Green arrows. I draft the car in front of me all the way up to 55 mph. The two lanes merge and skepticism ends up three or four cars behind me. Now a sweeping left turn over the hill reveals the airport across the river in the distance. A commercial jet thunders overhead on approach from God knows where. They land them two at a time at MSP. Cresting the hill I hold my draft. I’m about a car length and a half behind the car in front of me. From the right, another onramp joins ours to form the two lanes of the Mendota Bridge. Head check right. Clear. I tuck down and slingshot around my blocker into the right lane. The flat half mile of Mendota is my Bonneville. How fast will we go? I bury the throttle in the sweeping downhill approach. 65. 70. 75. 73 holds on the flat. The Vespa is solid as a rock. No shimmy. No drama. Over my right shoulder, at 3:00, is the St. Paul skyline. At 1:00 is Minneapolis — both skylines equally dominating and equally distant. The Minnesota river sweeps under me in a marshy blur and historic Fort Snelling looms on my right — the great fortress that it is — like Alcatraz in an impenetrable sea of bright green trees.
Slow down. I sit up and uncoil the throttle a bit. The wind fills my chest but is outdone by my leather jacket. It’s time for the awkward Bloomington Rd. pseudo exit. Keeping a watchful eye over my left shoulder for any cars trying to dive into the exit at the last second, I tuck the Vespa into the shallow off-camber bank of the offramp. Hold the lane. Don’t merge yet. This lane is about to disappear, but if I change lanes too soon, I’ll end up in that gigantic pothole on the seam — the scooter equivalent to Charlie Brown’s kite-eating tree. Head check left. Clear. I make the quick lane change just in time to then exit this road all together onto Hiawatha Ave. The light rail rumbles and lumbers overhead on its way to Fort Snelling station. Not taking the train today. It’ll be way too nice this afternoon not to ride.

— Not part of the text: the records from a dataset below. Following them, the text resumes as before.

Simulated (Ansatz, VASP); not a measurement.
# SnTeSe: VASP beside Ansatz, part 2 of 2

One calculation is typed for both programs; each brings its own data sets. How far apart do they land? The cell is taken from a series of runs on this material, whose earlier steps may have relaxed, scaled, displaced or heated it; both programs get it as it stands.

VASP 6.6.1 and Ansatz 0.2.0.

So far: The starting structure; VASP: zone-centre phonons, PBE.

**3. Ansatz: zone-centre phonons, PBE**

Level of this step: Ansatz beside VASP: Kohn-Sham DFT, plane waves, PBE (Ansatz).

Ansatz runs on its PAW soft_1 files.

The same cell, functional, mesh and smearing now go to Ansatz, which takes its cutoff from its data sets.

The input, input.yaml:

I turn right onto Minnehaha Parkway, past the dog park and past the narrow bridge to the VA complex. It’s time to meander. The parkway speed limit is 25 mph, but there are only a couple of stop signs and basically no merging traffic. Almost no traffic at all really. It’s a scooter’s home turf. It’s also both the easiest and the fastest way to the studio.
Time for the turning circle. We Americans are so bad at these things. I’m able to thread easily between cars. Thankfully it’s just a right turn for me on this leg of my commute. Nobody has to yield, or fail to. Now I just follow the river. The mighty Mississippi snakes its way along my right, maybe 100 ft below the roadbed. I’ll travel upstream all the way to the office. Holding a steady 30 mph, I weave along with the parkway. Overhead is a canopy of green, just sprouted with early spring. My commute rules.
Also to my right, a bike and pedestrian lane the width of a regular road lane follows the parkway. Runners. Joggers. People walking their dog. The occasional weird recumbent bicycle.
Oh not another one of these jackasses! A road cyclist skims the right edge of the northbound lane. For some reason completely lost on me, these guys (and they are always guys) insist on riding their bicycles in traffic even when there is a huge, dedicated, parallel bike path literally three feet to their right. Instead of using the path, they clog up the shoulder-less, narrow little two lane parkway. And you wonder why cars don’t respect you.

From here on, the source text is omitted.